Kurtis Hessel
Chemical Heritage Foundation, Brown Bag Lecture
Time: 12:00 to 1:00pm
Location: Chemical Heritage Foundation
Nineteenth-century English chemist Humphry Davy is best known for his electrochemical work at London’s Royal Institution, which included the discovery of numerous chemical elements, among them potassium, sodium, and chlorine. Davy’s experiments called into question then prevalent ideas about how the elements make up a given substance. Davy eventually inferred that perhaps chemical properties did not arise from single elements at all but from their peculiar combinations in more complex substances. By extension, despite the promise of unitary simplicity they offered, elements could only be conceived as inextricably bound to one another.

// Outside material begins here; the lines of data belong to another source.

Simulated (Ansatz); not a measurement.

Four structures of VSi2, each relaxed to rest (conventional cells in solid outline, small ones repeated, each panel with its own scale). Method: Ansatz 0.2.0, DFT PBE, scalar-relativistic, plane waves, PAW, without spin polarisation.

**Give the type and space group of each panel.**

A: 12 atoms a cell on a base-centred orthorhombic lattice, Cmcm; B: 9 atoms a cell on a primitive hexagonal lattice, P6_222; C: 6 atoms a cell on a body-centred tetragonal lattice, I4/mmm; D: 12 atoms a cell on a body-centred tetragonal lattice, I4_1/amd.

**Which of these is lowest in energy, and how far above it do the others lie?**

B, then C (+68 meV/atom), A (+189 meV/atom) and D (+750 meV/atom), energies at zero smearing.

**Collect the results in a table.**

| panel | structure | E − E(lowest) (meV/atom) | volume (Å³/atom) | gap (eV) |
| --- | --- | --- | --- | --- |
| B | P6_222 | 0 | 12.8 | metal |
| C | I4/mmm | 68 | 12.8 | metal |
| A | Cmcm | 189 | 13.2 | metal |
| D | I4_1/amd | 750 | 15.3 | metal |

This lecture considers this chemical development in light of Davy’s posthumously published work Consolations in Travel (1830), noted for its composite genres, disjointed narrative, overt mysticism, and complex theoretical and ideological positions. Kurtis Hessel will explore the ways in which the text’s fragmentation—which has perplexed critics and scholars since its publication—should be understood as a response to the period’s growing divide between scientific and humanistic discourses. Much as elementary unity was composite, Davy’s mixing of genres seems to offer a literary solution to the problem of divisions forming in human knowledge.